“You can’t pile together enough good people to make a great one.”
–– Bob Taylor, Founder and Associate Manager of Xerox PARC
Below is a post that I wrote a few years back (on my old blog) when I was still in the corporate realm doing recruiting consulting. I stumbled upon it earlier this week, and figured I’d re-post it here for those of you guys either hunting for talent or hunting for jobs. Hope this ignites some thoughts…
If you’ve had the pleasure (or displeasure) of reading some of my blog postings, you’ll know by now that I’m a big fan of revolution in the HR world. In a previous rant, I railed against organizations that insist on finding “perfect” candidates that fit their detailed job descriptions. The problem, I said, was that sometimes the perfect candidate doesn’t always “fit” what you laid out in the job description. In this entry, I’m expanding on that thought.
There’s always one thing that’s constantly running through my head as I interview or evaluate people for job opportunities: do they have talent that is capable of creating something remarkable for this organization?

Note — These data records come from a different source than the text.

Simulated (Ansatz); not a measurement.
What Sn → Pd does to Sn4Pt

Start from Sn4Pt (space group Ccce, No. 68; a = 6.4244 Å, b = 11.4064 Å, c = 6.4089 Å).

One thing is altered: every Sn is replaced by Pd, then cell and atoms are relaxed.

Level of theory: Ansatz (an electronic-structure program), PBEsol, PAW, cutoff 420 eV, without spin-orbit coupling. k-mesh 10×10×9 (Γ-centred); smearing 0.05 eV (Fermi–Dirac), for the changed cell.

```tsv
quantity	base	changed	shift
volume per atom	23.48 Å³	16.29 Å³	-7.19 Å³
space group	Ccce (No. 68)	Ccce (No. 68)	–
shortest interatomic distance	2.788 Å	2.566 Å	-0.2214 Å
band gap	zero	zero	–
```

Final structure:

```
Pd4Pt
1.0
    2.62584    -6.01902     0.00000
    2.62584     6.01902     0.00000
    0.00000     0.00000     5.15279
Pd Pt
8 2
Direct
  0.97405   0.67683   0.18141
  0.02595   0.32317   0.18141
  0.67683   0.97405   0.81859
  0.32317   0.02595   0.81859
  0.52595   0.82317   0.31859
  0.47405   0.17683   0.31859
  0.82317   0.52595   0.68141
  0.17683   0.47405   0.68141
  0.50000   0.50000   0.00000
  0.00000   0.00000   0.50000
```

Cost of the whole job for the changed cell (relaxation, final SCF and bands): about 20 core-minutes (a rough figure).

Because of this, there are times when I look for things outside the ordinary in people’s resumes, web sites, interviews, or whatever else I come across. In other words, I try to see if there is anything UN-usual about them.
It can be anything. I once read about a guy who wrote on his resume, “I created the world’s largest chocolate chip cookie and got listed in the Guinness Book of World Records.” While most people scanning this phrase might chuckle internally, they would never seriously take note of an accomplishment like this as indication that perhaps this person might be on to something even better than the world’s largest cookie.
But I do.
Why? I firmly believe that it’s the highly UN-usual people that create spectacular things for organizations. So while recruiters and HR people can roll their eyes at candidates who on the surface seem weird, I think that they’re missing out on some potentially outstanding talent.
Take Dennis Rodman, a former NBA player (I won’t go into the specifics, because most of you should know who he is. And if you don’t, just click on his name and read up). By most definitions, he was UN-usual. So much so, in fact, that people often ridiculed the way he presented himself on and off the court. While most people can’t argue with his effectiveness on the court (he once averaged a sickening 18.7 rebounds for a season), his UN-usual nature often made people question his talent compared to other greats.
But Rodman’s former coach, Phil Jackson, made an interesting point once about his ex-player. Jackson remarked, “[Rodman] has reached a heart space with members of the team I’d never anticipated. Dennis has been a real blessing for us, because he’s like a heyoka.” Jackson went on to explain that among the Lakota people a heyoka “was a cross-dresser, a unique person –– respected because he brought a reality change whenever you saw him.”
Sure, this example is about someone in the NBA. But how does this come to life in the business world? Let’s take a look at some examples:
Stephen Gillett, Senior Director of Engineering Operations, Yahoo! –– Aside from his skill qualifications, Gillett credits his hire to a realm that most corporate recruiters would shy away from: online role-playing games. As one of the top guild masters for the World of Warcraft game, Gillett credits his leadership prowess to his position as virtual guild master.
Jonathan Keats, Artist, Hotel des Arts –– Some people would have laughed at giving Keats a chance. But Hotel des Arts’ John Doffing saw something in Keats’ proposal to set up a camera that takes one long continuous shot (over 100 years) in order to capture time on film. Yes, you read that right. While a US scientific outpost in Antarctica summarily rejected Keats’ idea as “silly,” Doffing embraced the idea and allowed Keats to set up his camera inside one of the rooms at the Hotel.
If you were a recruiter, would you have gone after these people knowing these things? Would you have associated Stephen Gillett’s status as guild master to the ability to lead people on virtual networks? Would you have gone after Keats’ camera because you thought it would be an attraction for your hotel? Sadly, my guess is that not many people would have looked beyond their resumes and “credentials.”
But the fact is, the people I just mentioned are heyokas. Their ideas brought a reality change to their respective organizations. And that’s what you need if you want to survive in this ever-changing business climate.
So the next time you see someone unusual, ask yourself if they might be a heyoka. Then, flip it around and ask yourself: am I one? Are you creating reality changes in your organization? It’s not always bad being the unusual one…you might just be on your way to creating something remarkable.